Book Review: Finding Mighty

The calls for more diverse books, more diverse characters and more diverse writers has certainly paying off with a slew of amazing stories for audiences of all ages, providing different perspectives on experiences. I’ll put Sheela Chari’s Finding Mighty in that category, although her story would clearly hold up even without this talk of diversity.

Finding Mighty is a mystery story, of sorts, with a small group of urban New York City youths searching for hidden diamonds. The setting is the city itself, with Parkour being part of how young people navigate the landscape. Graffiti art and family history, and a rotating narrative view of different characters all provide tension and atmosphere that moves this story along.

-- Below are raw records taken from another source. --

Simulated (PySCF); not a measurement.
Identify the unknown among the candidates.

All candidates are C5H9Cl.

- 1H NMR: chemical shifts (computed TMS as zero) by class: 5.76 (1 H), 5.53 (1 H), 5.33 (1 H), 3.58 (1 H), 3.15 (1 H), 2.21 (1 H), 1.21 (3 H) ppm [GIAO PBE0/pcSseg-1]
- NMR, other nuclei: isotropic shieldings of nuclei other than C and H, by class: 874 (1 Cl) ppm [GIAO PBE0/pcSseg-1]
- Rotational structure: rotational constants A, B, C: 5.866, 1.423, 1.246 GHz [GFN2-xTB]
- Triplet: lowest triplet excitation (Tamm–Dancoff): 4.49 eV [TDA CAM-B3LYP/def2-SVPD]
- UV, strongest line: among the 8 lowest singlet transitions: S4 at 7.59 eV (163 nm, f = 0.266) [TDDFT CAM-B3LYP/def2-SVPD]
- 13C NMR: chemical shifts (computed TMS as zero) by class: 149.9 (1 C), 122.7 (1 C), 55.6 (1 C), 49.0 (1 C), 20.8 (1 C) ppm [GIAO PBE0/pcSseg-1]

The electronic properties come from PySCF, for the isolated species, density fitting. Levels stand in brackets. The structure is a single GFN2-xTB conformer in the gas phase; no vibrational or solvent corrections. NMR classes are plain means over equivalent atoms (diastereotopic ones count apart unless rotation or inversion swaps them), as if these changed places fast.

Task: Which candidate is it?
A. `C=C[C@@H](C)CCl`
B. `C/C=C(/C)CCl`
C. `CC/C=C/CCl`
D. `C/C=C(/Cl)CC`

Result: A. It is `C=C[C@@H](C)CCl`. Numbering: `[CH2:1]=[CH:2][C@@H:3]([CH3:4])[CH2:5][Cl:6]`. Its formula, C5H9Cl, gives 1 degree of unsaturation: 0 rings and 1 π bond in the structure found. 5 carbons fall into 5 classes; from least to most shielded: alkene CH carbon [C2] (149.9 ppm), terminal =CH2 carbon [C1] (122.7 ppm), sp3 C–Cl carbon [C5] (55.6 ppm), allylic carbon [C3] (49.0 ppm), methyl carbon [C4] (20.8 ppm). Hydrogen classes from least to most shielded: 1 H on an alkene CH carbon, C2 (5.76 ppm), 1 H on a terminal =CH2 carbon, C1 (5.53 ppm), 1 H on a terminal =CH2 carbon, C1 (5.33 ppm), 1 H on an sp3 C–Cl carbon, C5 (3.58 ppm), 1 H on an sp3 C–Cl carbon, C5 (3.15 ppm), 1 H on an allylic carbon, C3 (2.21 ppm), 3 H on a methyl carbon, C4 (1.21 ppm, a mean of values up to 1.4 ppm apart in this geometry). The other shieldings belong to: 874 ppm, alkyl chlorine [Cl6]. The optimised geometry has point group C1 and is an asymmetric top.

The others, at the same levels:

While one of the main characters, Myla, is Indian-American and the other, Peter, is African-American, (and one of their friends is white with Netherlands roots), this range of ethnicity is part of the fabric of the story itself. Chari addresses the difficulty of assimilation and retaining cultural connections, but only in service to the story. We understand these characters better as a result as they develop friendship and kinship, and perhaps, we come to understand each other, too.

I enjoyed the ways the kids put together the clues they find, and how the family histories are part of the mystery, and the way that the city itself was nearly a character — with subway trains and tracks, the old Aquaduct water system as part of a map,  historic houses, and more. It’s all woven together nicely.

This book is very appropriate for upper elementary and middle school students.